The point of a state in VeF is to represent the heartland of a nation; the people who actually matter when we talk about the nobility and the peasantry the monarch interacts with. That certainly means that every single province a naton holds should not necessarily be a state.

There is a difference between an accepted culture (such as a resurgant Byzantium which has a large Turkish population) and one which is truly equivalent to the primary culture. During the Spanish Empire's long holding of Naples and Sicily, those would definitely be classed as accepted cultures but yet the power of the monarch in both those regions and his interaction/relationship with the subjects in each of them was still quite different from that in Spain. Several hundred years with a Spanish king does not make you Spanish.

The problem with letting accepted cultures be the methodology by which states are made is that one can simply drop and add those cultures at will in such a way as to make everything a state.

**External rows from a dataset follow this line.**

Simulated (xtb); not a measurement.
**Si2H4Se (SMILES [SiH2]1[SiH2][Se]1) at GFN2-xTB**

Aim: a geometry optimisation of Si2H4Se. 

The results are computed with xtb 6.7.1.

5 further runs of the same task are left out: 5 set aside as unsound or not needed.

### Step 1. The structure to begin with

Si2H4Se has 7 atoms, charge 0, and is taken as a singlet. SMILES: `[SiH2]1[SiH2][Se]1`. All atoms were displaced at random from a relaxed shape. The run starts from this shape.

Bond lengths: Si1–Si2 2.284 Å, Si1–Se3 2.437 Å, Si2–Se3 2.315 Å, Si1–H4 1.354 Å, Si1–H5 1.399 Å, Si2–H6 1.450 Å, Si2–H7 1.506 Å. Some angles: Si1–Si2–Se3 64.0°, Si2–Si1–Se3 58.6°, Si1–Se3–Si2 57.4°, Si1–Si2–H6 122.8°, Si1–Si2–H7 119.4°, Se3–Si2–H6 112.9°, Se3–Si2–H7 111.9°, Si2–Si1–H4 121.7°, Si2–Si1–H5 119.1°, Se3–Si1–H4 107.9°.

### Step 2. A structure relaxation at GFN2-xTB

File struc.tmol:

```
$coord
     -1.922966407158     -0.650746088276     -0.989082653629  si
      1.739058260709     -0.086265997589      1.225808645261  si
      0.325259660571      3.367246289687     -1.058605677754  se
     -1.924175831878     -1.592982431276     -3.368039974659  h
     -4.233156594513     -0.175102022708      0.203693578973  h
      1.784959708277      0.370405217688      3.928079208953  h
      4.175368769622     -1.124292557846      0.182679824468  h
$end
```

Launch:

Proximity to the capital is bound to be itself arbitrary and wrought with complications; how far does it extend, what other factors get taken into account (if northern Sweden is too far from Stockholm are they somehow not offically Swedish despite being Swedish) (if I draw a circle from London that catches the south-west coast of Norway, am I seriously saying they can exert the same control over Agder [relatively short sea voyage] that they can over a province in Bavaria [abrupt sea voyage followed by a LONG land trek])
omega13 18 Sep, 2018 @ 4:10pm 
In my mind state/territories is supposed to simulate at least the amount of effort the center tries to control an area. Northern sweden is certainly swedish but it is also certainly harder for stolkholm to exert control over it. The difference between how much control London can exert on Kent and Northumbria is.
The point I'm trying to make is that hard breaks are not great ( this is why I'm not really a fan of state/territories in general) where things are much smoother. A State's 'heartland' is blury thing. The only thing that can be said for sure is that eminates from some center of power. It would be some weight formula where distance (land and sea provinces should be counted differently) and other factors (religious tolerance, cultural acceptence, tech, ruler ability, stability, devlopment, etc) get smashed to together somehow and ther result is something that would reflect the amount of control the center exerts. This would result in an emergent 'heartland' that gradually changes into the periphery. The state/territory mechanic could then be used as a way to approximate a delibrate granting/revoking of local self-rule.